Planning Commission chairman Jim Scully said he agreed with the ordinance when it was first proposed, but has since changed his mind. "At the beginning it sounded like a good idea to get the ball rolling with the school board, but the school board didn’t do anything in my eyes to help alleviate the overcrowding," he said. "They got six new schools in seven years.

They didn’t exhaust their options. The county is hurting for money. I pushed for the schools to help alleviate the overcrowding."

Scully said schools director Alvin Hord didn’t do enough to address overcrowding before expecting the planning commission to act. He said Hord could have been done more in speaking with growing towns around the county like Louisville and Maryville and the school system could have redistricted students to lesser crowded schools. They also could have used state criteria to determine overcrowding instead of the standard set in such places as Washington, D.C., Washington state and Chicago, Scully said.

When questioned about redistricting, Hord said the move wasn’t as easy as some would like. In some cases, getting a required number of students redistricted would mean affecting residents in large areas because fewer people live in some of the more rural areas of the county.

Louisville resident and Citizens for Better Government group leader Jim Folts said the regulation was a good idea. "If you read the planning documents the county puts out, it states the purpose of planning is to make sure the infrastructure is in place to support growth, and you don’t have growth without infrastructure," he said. "Given that that’s the purpose, the four lot limit was an attempt to bring the rate of growth into harmony with the growth of the infrastructure. As far as we are concerned, we don’t see any other issue."

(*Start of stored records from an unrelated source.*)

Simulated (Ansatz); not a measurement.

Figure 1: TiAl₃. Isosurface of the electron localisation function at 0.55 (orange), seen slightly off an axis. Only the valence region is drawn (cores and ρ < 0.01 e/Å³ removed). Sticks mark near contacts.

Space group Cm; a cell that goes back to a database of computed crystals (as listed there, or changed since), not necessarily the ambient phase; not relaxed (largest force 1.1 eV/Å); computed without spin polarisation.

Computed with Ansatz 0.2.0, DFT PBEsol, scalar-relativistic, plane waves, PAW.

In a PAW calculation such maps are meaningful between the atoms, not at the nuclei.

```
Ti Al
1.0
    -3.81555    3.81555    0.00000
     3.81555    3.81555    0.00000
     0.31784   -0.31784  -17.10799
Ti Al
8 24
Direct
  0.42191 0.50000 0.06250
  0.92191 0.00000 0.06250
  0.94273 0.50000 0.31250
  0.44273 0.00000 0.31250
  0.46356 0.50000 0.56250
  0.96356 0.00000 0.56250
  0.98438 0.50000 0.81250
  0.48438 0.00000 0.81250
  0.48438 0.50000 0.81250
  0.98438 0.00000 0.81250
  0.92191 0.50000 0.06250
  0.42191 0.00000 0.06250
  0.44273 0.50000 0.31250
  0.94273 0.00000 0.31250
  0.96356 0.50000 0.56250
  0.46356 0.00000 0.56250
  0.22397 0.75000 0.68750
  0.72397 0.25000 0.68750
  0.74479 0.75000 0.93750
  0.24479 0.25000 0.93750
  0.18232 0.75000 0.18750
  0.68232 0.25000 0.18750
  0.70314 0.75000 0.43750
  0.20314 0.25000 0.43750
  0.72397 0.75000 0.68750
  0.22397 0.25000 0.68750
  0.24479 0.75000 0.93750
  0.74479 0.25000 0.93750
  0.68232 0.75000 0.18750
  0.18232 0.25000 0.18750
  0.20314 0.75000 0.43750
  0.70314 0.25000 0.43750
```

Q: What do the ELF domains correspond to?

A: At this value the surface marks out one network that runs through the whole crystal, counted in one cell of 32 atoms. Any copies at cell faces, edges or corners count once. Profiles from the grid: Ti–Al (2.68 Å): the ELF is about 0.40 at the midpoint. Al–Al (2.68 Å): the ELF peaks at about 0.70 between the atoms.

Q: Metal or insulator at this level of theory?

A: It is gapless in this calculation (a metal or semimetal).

Louisville resident Joe Gallagher said the moratorium should continue, considering the infrastructure needs of the county. "Yes, I think that building residential development at a pace where we don’t have room for the school children in our schools is foolish," he said.

Blount County School Board chairman Mike Treadway said the board recently directed him to write a letter encouraging the commission to keep the regulation in place. "It was a good thing they had it in place, especially in areas of intolerable schools, because we were already overcrowded, and the more people we put in a school made a bad situation worse," he said.

Builder Bob Reed said the move was more about slowing growth than addressing school overcrowding, which could have been done without slowing growth.

"I just don’t think that was the way to go about it," he said. "The effect of what they did was way worse than what they accomplished. They used that for an excuse to shut down building, which wasn’t really their problem."

Cunningham said tying subdivision approvals to school numbers isn’t good and allowing only four lots per plat per year isn’t feasible. "You can’t put together a development and do the debt service by only being allowed four lots a year. We have to create places for people to live. How do you control it?" he said.

Cunningham said the formulas used to determine overcrowding weren’t viable and said every school in Knoxville would be deemed intolerable under the Blount County schools standards.

"With the freshmen academies (at Heritage and William Blount high schools) coming on, I think the overcrowding situations are going to be taken care of for up to nine years," he said.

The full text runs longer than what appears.